Homily on the Exaltation of the Holy Cross

Msgr. Carlo Maria Viganò

Fest of the Exaltation of the Holy Cross

14 September 2023

Arbor decora et fulgida,
ornata Regis purpura,
electa digno stipite
tam sancta membra tangere.

 

What Cicero defined as “the most terrible and most infamous torture,” the punishment reserved for slaves and which the Romans looked upon with horror, has become a reason for glory for Christians: Mihi autem absit gloriari, nisi in cruce Domini nostri Jesu Christi: per quem mihi mundus crucifixus est, et ego mundo – But may I never boast except in the cross of Our Lord Jesus Christ: through which the world has been crucified to me, and I to the world (Gal 6:14), exclaims Saint Paul. The Introit of today’s Mass reminds us that in the Cross resides our salvation, our life, the Resurrection, and that through it we have been saved and set free. 
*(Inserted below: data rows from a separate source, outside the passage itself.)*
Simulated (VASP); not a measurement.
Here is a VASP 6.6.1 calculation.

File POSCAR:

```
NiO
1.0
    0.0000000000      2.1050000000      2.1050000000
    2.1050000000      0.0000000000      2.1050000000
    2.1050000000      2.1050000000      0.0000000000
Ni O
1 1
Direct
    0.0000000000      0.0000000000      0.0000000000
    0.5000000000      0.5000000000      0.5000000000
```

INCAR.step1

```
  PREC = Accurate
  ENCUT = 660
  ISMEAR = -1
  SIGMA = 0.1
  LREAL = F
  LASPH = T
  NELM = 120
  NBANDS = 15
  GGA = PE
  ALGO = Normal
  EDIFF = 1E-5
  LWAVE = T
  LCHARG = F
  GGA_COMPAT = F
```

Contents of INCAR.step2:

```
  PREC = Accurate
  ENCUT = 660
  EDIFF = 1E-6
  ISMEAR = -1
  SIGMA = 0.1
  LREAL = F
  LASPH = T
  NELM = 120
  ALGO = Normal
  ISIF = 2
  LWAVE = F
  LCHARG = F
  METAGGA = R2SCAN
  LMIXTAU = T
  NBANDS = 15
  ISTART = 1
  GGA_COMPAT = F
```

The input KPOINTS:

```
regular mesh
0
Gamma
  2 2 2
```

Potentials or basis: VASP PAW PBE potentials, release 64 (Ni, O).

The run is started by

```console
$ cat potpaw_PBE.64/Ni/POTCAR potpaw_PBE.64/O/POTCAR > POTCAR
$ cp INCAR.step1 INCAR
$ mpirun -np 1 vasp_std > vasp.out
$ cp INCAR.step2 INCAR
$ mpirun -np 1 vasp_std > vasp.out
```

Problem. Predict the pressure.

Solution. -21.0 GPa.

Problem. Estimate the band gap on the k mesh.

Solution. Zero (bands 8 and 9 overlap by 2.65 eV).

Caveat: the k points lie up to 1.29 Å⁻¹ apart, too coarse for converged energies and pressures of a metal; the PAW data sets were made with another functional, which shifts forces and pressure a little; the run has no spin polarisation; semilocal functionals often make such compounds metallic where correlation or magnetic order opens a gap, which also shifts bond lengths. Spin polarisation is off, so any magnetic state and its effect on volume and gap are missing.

Ever since the year 335 of the Christian era, the Church has solemnly celebrated the Feast of the Holy Cross – which in ancient times was equal in dignity to Easter and Epiphany – when the Sacred Wood was found by the Empress Saint Helena, the mother of Constantine. The feast of ὕψωσις, the Exaltation of the Cross, was adopted by Emperor Heraclius in 612, but two years later the Persians sacked Constantinople by fire and sword, and their king Khosrau II seized the Cross and made a faldstool out of its wood as a sign of contempt. In 628 Heraclius, victorious over the Persians, brought back the Holy Cross, first to Constantinople and then to Jerusalem. 

The texts of the liturgy still echo the penitential character and the sadness of the moment in which the Byzantine Empire, troubled by the war against the Persians, saw the Holy Cross, which until then had been carried at the head of the Christian army, stolen and profaned. Today we too find ourselves troubled by these twofold sentiments: on the one hand, joy at the triumph of Christ’s Cross; on the other, sorrow over the state of nations and of the Church herself. We too see new Khosraus desecrating the symbol of Redemption: those who are invading civil society and the ecclesial body. And what pains us most is to witness this impious desecration accompanied by the silence or even the complicity of the Hierarchy of the Church, which is subservient to the enemy and traitor of Christ.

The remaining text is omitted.